T.J. Watt was completely candid in his lengthy interview with The Pivot Podcast. The Steelers star talked about almost giving up on football at one point.
Recently, Pittsburgh Steelers star defender, T.J. Watt had a lengthy interview with The Pivot Podcast in which he candidly shared many interesting tidbits about his past. Former NFL players Ryan Clark, Channing Crowder, and Fred Taylor drilled Watt with some deep and personal questions.
One after the other, Watt managed to give a seemingly perfect response to everything they asked as he exuberated with humility and professionalism. The reigning NFL Defensive Player of the Year talked about his upbringing and even admitted that he can’t compare himself to his older brother, J.J. However, one of the most candid statements Watt made had to do with doubt concerning his potential football career.
In his early days at Wisconsin, T.J. Watt talked about how discouraging it was to deal with one knee injury after the next. Later in the interview, Crowder revisited Watt’s injury history, which included knee cap dislocations and multiple knee surgeries, and asked him if there was a time when he did doubt his future football career. Here’s how Watt responded:
"Oh, of course. Those college years were the toughest for me. I remember distinctly after one of the times my knee popped out, I went to the locker room and just dropped to my knees and called my dad. It was crazy, because he knows when we are practicing, right? So I called him and he knew it was in the middle of practice and he knew exactly what it was. I was like ‘Dad, I don’t know, man. This keeps happening to me. I don’t understand. I know you’re a firefighter. I might have to go that route.’"
T.J. continued by saying that his father encouraged him to take a second and not make any decisions ‘in the moment.’ He told him to ‘let everything process and figure it out.’
Obviously, Watt ultimately chose to stick with football, but he chalks that up to the incredible support system that he has had with his family his whole life. His father was a firefighter, and I’m sure T.J. Would have poured his heart into that profession had he gone that route. I am thankful for all of the heroes keeping us safe out there, but as a Steelers fan, I’m certainly glad that Watt persevered and stuck with football.
What would a hypothetical Steelers team look like without Watt
T.J. Watt didn’t expand on how seriously he contemplated pursuing a new career path or if his words simply came out of a moment of frustration, but I’d hate to think of what a Pittsburgh Steelers team would look like without him.
Let’s explore that for a minute. Hypothetically, let’s pretend that stealing Watt with the 30th overall pick in the 2017 NFL Draft was not an option. Then what? In addition to having a need for an edge defender to play alongside an up-and-down Bud Dupree and a 39-year-old James Harrison, the Steelers seemed to be eying a linebacker to pair with Ryan Shazier.
Reuben Foster was a player who reportedly had a lot of interest in drafting. He was ultimately selected one pick after Watt by the San Francisco 49ers. Foster had issues with suspensions and was arrested for marijuana charges. When it was all said and done, he didn’t even last two full seasons in the NFL.

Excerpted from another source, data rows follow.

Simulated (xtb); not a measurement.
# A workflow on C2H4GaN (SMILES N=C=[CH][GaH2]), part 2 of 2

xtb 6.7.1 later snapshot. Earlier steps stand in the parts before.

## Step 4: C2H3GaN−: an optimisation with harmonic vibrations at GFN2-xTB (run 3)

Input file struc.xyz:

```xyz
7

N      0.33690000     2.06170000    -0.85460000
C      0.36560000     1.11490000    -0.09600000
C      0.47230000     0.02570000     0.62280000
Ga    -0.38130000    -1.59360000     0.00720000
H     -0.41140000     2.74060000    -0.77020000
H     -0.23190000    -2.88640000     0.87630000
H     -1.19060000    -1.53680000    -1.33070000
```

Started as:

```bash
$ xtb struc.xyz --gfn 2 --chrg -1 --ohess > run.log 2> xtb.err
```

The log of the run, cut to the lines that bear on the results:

While Shazier did end up suffering a career-ending spinal injury, selecting Foster instead of Watt may have forced Vince Williams to miss his window of opportunity with the team as well, as his best seasons came following the 2017 draft.
Obviously, we don’t know how things could have played out in a 2017 NFL Draft that didn’t include T.J. Watt, but the reigning NFL Defensive Player of the Year was clearly the best choice they could have made. Steelers fans can be thankful that he didn’t give up on his football career when he was at his lowest point in college.